Michael Hanna is completely right in this Foreign Policy piece:
As a matter of democratic principle, the concentration of political power represented by President Morsi's constitutional decree is wholly objectionable. These actions are even more objectionable coming as they do in the midst of a transition that will define the parameters and fundamentals of a new political and constitutional order. As a result of the self-granted authority to appoint a new constituent assembly if the current body fails to produce a constitutional draft for ratification, President Morsi will have vast coercive authority to influence the drafting of the constitution. In light of the decisive role of his Muslim Brotherhood colleagues and other Islamist allies on the assembly, the work of the current assembly could be intentionally undermined in the hopes of a more compliant body selected by the president. While political constraints might curtail the practicability of this threat, it nonetheless might influence the contours of discourse and debate within the assembly.
Furthermore, the domineering approach of the Muslim Brotherhood to the transitional period and their exercise of political power should give pause to those beguiled by assurances of inclusion and broad-based political consensus. The track record of the Brothers during this period is characterized by promises broken and silence in the face of SCAF abuses, such as military trials for civilians and the application of the emergency law for most of the SCAF's tenure. The Brothers, in tandem with the SCAF, also sought to tarnish those intent on continuing the protest movement through mass mobilization and public actions. Their tenure in parliament was marked by unilateralism, lack of consultation, and consistent efforts to dominate all facets of the political process. While giving rhetorical credence to notions of inclusivity and consensus, their attempts to dictate the constitutional-drafting process belied any such assurances. With institutional aggrandizement as their lodestar, the Brothers managed to alienate nearly the entire Egyptian political class. With this recent history in mind, it is unreasonable to accord them unlimited faith and trust -- faith and trust that would be misplaced if accorded to the most enlightened of philosopher kings.
And he even offers some options:
As such, a constitutional decree could embed checks and balances on executive authority. This is complicated by the absence of a parliament after it was dissolved by the SCAF in accordance with a judgment by the Supreme Constitutional Court (SCC), but there are imaginative alternatives if there is a will and interest in political balance. One such approach would be to vest temporary legislative authority in the currently-functioning constituent assembly. Another alternative would be to construct a broad-based council composed of diverse representatives of the political class whose ratification of legislation would be necessary for promulgation. The president could also issue a transitional decree enshrining individual rights to blunt concerns that this government will now consolidate power by silencing critics and muzzling expression. None of these options are ideal, but they are a qualitative improvement over dictatorial power.

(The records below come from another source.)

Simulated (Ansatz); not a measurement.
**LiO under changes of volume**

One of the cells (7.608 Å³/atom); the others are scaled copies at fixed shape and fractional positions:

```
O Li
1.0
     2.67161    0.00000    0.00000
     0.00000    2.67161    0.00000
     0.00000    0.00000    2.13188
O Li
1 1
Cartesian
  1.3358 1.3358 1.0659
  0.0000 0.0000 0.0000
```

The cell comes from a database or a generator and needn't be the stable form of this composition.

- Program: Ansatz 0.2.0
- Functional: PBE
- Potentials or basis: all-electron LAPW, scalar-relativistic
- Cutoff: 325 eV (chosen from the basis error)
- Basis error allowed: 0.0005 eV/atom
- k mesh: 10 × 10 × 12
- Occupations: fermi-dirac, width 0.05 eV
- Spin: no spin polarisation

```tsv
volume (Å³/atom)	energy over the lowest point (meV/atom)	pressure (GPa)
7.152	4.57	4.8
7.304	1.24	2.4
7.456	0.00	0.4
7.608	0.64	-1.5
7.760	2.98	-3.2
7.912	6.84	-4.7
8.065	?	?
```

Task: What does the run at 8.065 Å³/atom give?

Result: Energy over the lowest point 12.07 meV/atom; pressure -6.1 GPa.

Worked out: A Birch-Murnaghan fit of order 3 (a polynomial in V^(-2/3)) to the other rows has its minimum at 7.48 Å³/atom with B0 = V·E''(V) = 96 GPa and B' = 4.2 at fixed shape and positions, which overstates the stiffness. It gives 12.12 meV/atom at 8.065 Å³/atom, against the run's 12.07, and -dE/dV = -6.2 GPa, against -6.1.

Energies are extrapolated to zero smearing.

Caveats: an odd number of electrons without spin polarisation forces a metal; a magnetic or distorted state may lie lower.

I made a similar argument in my National column yesterday:
It might be argued that in the absence of a parliament, Mr Morsi had no choice but to assume these responsibilities - someone had to other than the military. But, considering the legal and constitutional limbo he is operating in, it might have been wiser to ensure power is shared or at least to engage other political forces.
The appointment of the new vice president, Mahmoud Mekky, a senior judge said to have Brotherhood sympathies who was a leader of the fight for judicial independence under Mubarak, reinforced the perception that Mr Morsi is not reaching out. Christians, women and personalities of diverse political backgrounds have not been promoted despite Mr Morsi's pledge to be a uniter.
In Mr Morsi's defence, he is not alone in bearing responsibility for this. Over the past month and a half, many personalities - from young revolutionaries to secular politicians - turned down offers from the Morsi administration, preferring to remain in opposition.
The calculus then may have been that, as long as Mr Morsi and Scaf were at loggerheads, it was better to be on the outside - or even simply that participating in an administration that lacked formal power was pointless. Well, the situation has changed. Being in government in today's Egypt is an ungrateful proposition, but one cannot simultaneously complain of a Muslim Brotherhood hegemony and reject offers of power-sharing without even testing if they are genuine.
On Sunday, Mr Morsi should have called for a national conference to hammer out a compromise on the constituent assembly. He can still do so, and perhaps even delegate legislative power to that assembly or give it some kind of veto over new legislation.
I think it's very important to stress that there is no reason to expect magnanimity from the Muslim Brotherhood and Morsi. They appear to have a clear idea of what they want and how to implement it. Their opponents should also have a clear idea of what they want, be willing to get their hands dirty and take up opportunities to have a seat at the table. The various parties should now make their demands, and the conditions of their participation clear — personally, I think they need to demand that Morsi amend his recent changes to the constitution by withdrawing his power to appoint a constituent assembly and delegate legislative power to a new assembly. They better articulate that demand clearly and show a strong consensus.